Meshack Ochieng T/A Mecko Enterprises v Chairman Board of GovernorsNg’iya Girls High School,Principal Secretary, Ministry of Education,Attorney General,Secretary Cordinator Economic Stimulus Programme Public Works & Cabinet Secretary, National Treasury [2018] KECA 88 (KLR)
Full Case Text
IN THE COURT OF APPEAL
AT NAIROBI
(CORAM: GITHINJI, VISRAM & KIAGE, JJ.A)
CIVIL APPEAL (APPLICATION) NO. 54 OF 2015
BETWEEN
MESHACK OCHIENG T/A MECKO ENTERPRISES.............. APPLICANT
AND
CHAIRMAN BOARD OF GOVERNORS
NG’IYA GIRLS HIGH SCHOOL ......................................1STRESPONDENT
THE PRINCIPAL SECRETARY,
MINISTRY OF EDUCATION .......................................... 2NDRESPONDENT
ATTORNEY GENERAL.....................................................3RDRESPONDENT
SECRETARY CORDINATOR ECONOMIC
STIMULUS PROGRAMME PUBLIC WORKS..................4THAPPLICANT
CABINET SECRETARY, NATIONAL TREASURY........... 5THAPPLICANT
(Appeal from the ruling and order of the Court of Kenya at Nairobi (Hon. Lady Justice J. Kamau) dated 19thDecember, 2014
in
Misc. Civil Appln. No. 445 of 2013)
***************************
RULING OF THE COURT
The application before us is a strange one. Expressed as brought under Rule 35(1) of the Court of Appeal Rules, by Meshack Ochieng T/a Mecko Enterprises who was the 1st respondent in CivilAppeal No. 54 of 2015, it seeks orders;
“1. That, the 2nd, 3rd, 4thand 5threspondents herein in order (3) are hereby ordered to settle interest of late payment of Kshs. 32,616,629. 80 to Meshack Ochieng’ the 1strespondent herein payable within thirty (30) days from the date hereof with interest at the rate of 20. 5% in full payment.
2. Cost of application and appeal be awarded to the applicant.
3. The court to certify the matter as urgent.”
The first of those orders seeks a substantial determination in the question of interest for late payment of a decretal sum which the applicant computes at Kshs 32,616,629. 8, which should then attract further interest at 20. 5% per annum until payment in full.
In grounds forming the basis for the application, the motion on its face lists excerpts from the order of this Court dated 20th June 2016 the correction of which the application purports to seek under Rule 35(1), as well as of a ruling by Olga Sewe, J. and of certain provisions of the Constitution. The same hotch-potch of excerpts and provisions is what constitutes the supporting affidavit of Meshack Ochieng sworn on 11th April 2018.

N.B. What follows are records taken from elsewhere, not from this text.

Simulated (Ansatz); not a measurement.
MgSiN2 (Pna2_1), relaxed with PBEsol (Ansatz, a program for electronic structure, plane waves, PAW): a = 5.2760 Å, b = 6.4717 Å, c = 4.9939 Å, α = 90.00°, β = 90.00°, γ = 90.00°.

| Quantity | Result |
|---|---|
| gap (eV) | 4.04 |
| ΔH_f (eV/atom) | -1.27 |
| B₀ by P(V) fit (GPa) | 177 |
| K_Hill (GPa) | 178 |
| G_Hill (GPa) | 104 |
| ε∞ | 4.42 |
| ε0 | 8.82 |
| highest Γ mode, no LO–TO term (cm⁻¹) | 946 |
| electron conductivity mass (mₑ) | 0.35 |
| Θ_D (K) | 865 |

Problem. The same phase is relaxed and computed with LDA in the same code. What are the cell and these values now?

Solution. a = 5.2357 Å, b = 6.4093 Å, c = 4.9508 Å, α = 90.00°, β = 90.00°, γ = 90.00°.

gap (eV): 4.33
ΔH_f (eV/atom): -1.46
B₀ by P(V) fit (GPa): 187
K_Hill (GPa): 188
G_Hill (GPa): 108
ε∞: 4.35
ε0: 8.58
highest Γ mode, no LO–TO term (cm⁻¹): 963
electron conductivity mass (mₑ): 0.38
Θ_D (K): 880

The reason why we characterized the application as strange at the beginning of this ruling is simply that whereas it purports to be brought in Civil Appeal No. 54 of 2015, that appeal no longer exists having been withdrawn by consent of the parties when they appeared before the Court (Karanja, Mwilu and Azangalala JJ.A) on 20th June 2016 and the following brief order was made by that bench;
“By consent of the parties herein confirmed and enforced by their filed consent herein on 17thJune, 2016 marking the appeal as fully settled out of court, and which we adopt as a court order and at the request of all parties now present in court, appeal no. 54 of 2015 is marked as withdrawn under rule 96(5) of our rules.”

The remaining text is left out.